Josh recently suggested that we get some family photographs taken. He learned of a coworker who has a photography business on the side, and thought it would be a nice way to capture our family in this season of life.
I found every reason to say no. Winter isn’t always an ideal backdrop, not to mention we would all be shivering in the cold weather. Would Cece be in the photographs? Shouldn’t we just wait until I hopefully get pregnant again and make it a maternity shoot? I told him I would think about it.
The first time we had professional family photos done was in the fall of 2020. Kyeler was 9 months old and CJ was 2 months. It shouldn’t surprise you to learn that we have a grand total of about 3 photos where both babies weren’t crying. We decided to wait awhile before scheduling another session.
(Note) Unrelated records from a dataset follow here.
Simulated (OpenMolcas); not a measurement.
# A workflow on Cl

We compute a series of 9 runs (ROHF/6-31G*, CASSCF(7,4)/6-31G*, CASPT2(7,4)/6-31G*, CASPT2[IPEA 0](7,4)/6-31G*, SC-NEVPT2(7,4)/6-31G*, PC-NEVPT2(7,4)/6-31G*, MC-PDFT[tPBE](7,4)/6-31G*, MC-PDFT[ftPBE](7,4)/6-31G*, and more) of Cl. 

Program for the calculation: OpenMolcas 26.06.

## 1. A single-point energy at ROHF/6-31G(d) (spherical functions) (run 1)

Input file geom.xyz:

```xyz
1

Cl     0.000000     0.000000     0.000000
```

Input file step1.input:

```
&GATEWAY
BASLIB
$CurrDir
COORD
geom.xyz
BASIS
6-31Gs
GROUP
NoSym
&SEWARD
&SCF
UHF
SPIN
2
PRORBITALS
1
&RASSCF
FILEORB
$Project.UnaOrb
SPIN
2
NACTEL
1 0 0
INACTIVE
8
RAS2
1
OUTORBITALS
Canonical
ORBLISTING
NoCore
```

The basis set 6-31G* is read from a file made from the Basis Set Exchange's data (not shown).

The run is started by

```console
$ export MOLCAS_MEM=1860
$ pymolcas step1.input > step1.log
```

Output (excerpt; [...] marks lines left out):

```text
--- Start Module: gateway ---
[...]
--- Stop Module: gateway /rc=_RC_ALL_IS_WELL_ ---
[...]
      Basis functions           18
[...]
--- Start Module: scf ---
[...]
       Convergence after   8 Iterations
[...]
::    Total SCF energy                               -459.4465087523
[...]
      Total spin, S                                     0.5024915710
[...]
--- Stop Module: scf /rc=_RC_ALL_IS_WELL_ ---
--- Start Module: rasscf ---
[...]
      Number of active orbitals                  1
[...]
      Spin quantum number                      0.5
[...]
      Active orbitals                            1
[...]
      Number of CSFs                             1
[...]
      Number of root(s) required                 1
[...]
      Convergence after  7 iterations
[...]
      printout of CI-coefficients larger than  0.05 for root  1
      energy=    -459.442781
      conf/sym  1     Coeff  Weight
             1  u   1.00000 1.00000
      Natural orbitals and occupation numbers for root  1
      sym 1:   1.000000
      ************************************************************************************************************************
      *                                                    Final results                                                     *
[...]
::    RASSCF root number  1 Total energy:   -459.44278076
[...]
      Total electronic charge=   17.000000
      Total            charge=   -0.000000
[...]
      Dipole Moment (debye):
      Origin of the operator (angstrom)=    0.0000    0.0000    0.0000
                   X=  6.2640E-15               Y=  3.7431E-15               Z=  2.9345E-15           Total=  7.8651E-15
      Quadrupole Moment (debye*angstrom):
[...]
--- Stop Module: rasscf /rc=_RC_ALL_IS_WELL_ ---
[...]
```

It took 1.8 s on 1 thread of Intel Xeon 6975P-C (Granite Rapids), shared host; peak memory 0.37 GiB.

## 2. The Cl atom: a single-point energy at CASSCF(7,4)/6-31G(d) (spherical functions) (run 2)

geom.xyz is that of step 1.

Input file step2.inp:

At the beginning of 2022, I thought about getting some more photos done. But then Josh and I started talking about growing our family, and I didn’t want to be posing and smiling for pictures while feeling nauseous and bloated. So I postponed the photo session a little longer.
I got pregnant in August, and it didn’t take long for me to begin dreaming of a spring maternity shoot. The weather would be balmy, the background dripping with flowers, and I’d be sporting a giant baby bump underneath a flowing pink dress. The boys would look dapper and hopefully be old enough to smile for the camera instead of grimacing at it. It was the perfect scene in my mind’s eye—our family of almost five, glowing in the warmth of a spring evening.
Then, in October, we lost our baby. I had to grapple with the reality that there would be no spring baby bump, no May due date, no precious new child to welcome home. The idea of a family photo session lay cast aside and forgotten, along with so many of my other hopes and dreams. Until Josh came home from work one day in early December, reminding me that this season is still worth capturing, even if it doesn’t look like I expected it to.
I can usually think of a million reasons to not live in the present moment. To not celebrate the family I have right now, living under my roof right now, playing and fighting and laughing together right now. There are so many excuses to wait until everything feels tied up neatly with a bow before I let myself rejoice in it—to postpone not just a family photo shoot but joy itself.
“Let’s get the photos done,” I told Josh.

This is the life I have now, the family I have now. And I love these people so much that it stretches the confines of my very heart, making it physically ache sometimes. Who knew that being a mother would be so terrifyingly heartbreaking, so overwhelmingly joyful?
This season is hard in a lot of ways, but it’s beautiful, too. I’m delighted each and every day by the unique magic of toddlerhood, and I’m so grateful for a marriage that is a soft place to land. I’m glad we chose to capture these moments in time—these lovely, difficult, never-to-come-again moments, with the precious family I have now.